|Vol. V, No. 4, Spring 1992|
by Julie Hammond March
Julie March is Curator of Collections and Exhibits of the History Museum at Bentley House in Springfield, Missouri. This article was prepared in conjunction with her research for an exhibit at the Museum about the Bentley family.
Springfield is to have another lovely residence. It is to be built by J.F.G. Bentley of the Bank of Springfield on Washington A ve....The Bentley home is to be the English Village type of the Elizabethan period. The front will be of pressed brick with brownstone trimmings, the upper story is a framehouse of cement panels. There will be 14 rooms and the house will have hot water heat. It will cost about $15,000. (The Springfield Leader, February 22, 1892.)
The Bentley house soon became a center for lavish entertaining. The society page of The Springfield Leader included the following on May 28, 1894:
The outstanding social event of this week was the elegant reception given by Mrs. J.F.G. Bentley at her beautiful new home on Washington and Calhoun. Thursday afternoon lady fi'iends of Mrs. Bentley were received and in the evening she and Mr. Bentley entertained the Jaculty and trustees of Drury College. The house was decorated in roses, a diffrent color being used in each room.

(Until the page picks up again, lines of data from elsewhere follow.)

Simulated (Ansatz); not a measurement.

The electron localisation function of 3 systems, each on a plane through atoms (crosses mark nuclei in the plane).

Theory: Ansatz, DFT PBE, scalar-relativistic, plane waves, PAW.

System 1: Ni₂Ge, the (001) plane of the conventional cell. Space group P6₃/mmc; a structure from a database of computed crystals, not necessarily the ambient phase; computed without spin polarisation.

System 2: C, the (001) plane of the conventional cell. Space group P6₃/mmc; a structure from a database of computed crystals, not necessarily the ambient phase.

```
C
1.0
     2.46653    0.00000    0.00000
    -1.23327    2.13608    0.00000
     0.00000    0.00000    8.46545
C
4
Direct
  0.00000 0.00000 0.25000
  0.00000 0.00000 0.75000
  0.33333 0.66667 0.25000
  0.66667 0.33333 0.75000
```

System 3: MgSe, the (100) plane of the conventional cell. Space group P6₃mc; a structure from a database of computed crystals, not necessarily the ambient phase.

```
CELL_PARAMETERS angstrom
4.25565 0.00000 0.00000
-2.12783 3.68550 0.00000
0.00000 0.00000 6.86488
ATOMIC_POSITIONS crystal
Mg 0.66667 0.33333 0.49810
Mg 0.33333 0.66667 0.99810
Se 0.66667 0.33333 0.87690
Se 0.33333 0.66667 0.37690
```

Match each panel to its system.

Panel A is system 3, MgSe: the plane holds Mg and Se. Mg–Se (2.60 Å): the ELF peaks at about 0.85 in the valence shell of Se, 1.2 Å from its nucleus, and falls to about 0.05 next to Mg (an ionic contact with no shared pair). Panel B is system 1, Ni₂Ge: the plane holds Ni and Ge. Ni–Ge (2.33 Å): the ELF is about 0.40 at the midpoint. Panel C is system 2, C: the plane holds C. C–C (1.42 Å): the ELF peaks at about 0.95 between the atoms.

J.F.G. Bentley's several fraternal organizations often met at the home. He was a Royal Arch Mason and a member of Friends in Council.
The parlor was often used fi)r special occasions, as for example the weddings of two of Mrs. Bentley's nieces. For its part the library was used much as we would use a family room today. It possessed a fine collection of books on many subjects. The family often spent the evening together there, reading to each other.
A large carriage house stood to the east of the house with ample room below for horses and carriages, and an apartment above for servants.
When sons Elwyn and Frank Bentley went to college at Cornell, their mother accompanied them to cook and keep house. They returned to Springfield to again live at home with their parents. The Bentlcys had come from comparatively humble beginnings, but they made certain that the sons benefitted from the many advantages provided by wealth. Elwyn and Frank worked at the Bank of Springfield until J.F.G.'s death in 1912. Soon thereafter the bank was sold; and Elwyn and Frank "retired" at ages 46 and 44.
Elwyn Bentley spent a great deal of time in New York City, where he studied philosophy, music, and dancing. In Springfield he was the leader of The Round Table, a group of professional and business men who met to discuss philosophy and other topics. He never married, and became increasingly eccentric as the years passed. In 1931 he was arrested in St. Louis for practicing dentistry without a license-- with tragic consequences. The Springfield Leader reported:
Elwyn B. Bentley, 60, whose eccentric career as a banker, scholar, and amateur dentist ended last night when he took his own life at the home of his brother...Tile suicide came while Bentley was acutely conscious of the humiliation resulting from his arrest....Friends here believed he would escape prosecution but apparently it was with Bentley not a question punishment but of damaged pride and disgrace to his family.
The year Frank Bentley retired, he married Georgia Moist Wiley, and subsequently concentrated his energies on genealogical research and writing. The couple had a fine library which was begun in earlier years by Frank's father, J.F.G. Bentley. Frank and Georgia stayed at home a great deal and were described by relatives as being "bookish."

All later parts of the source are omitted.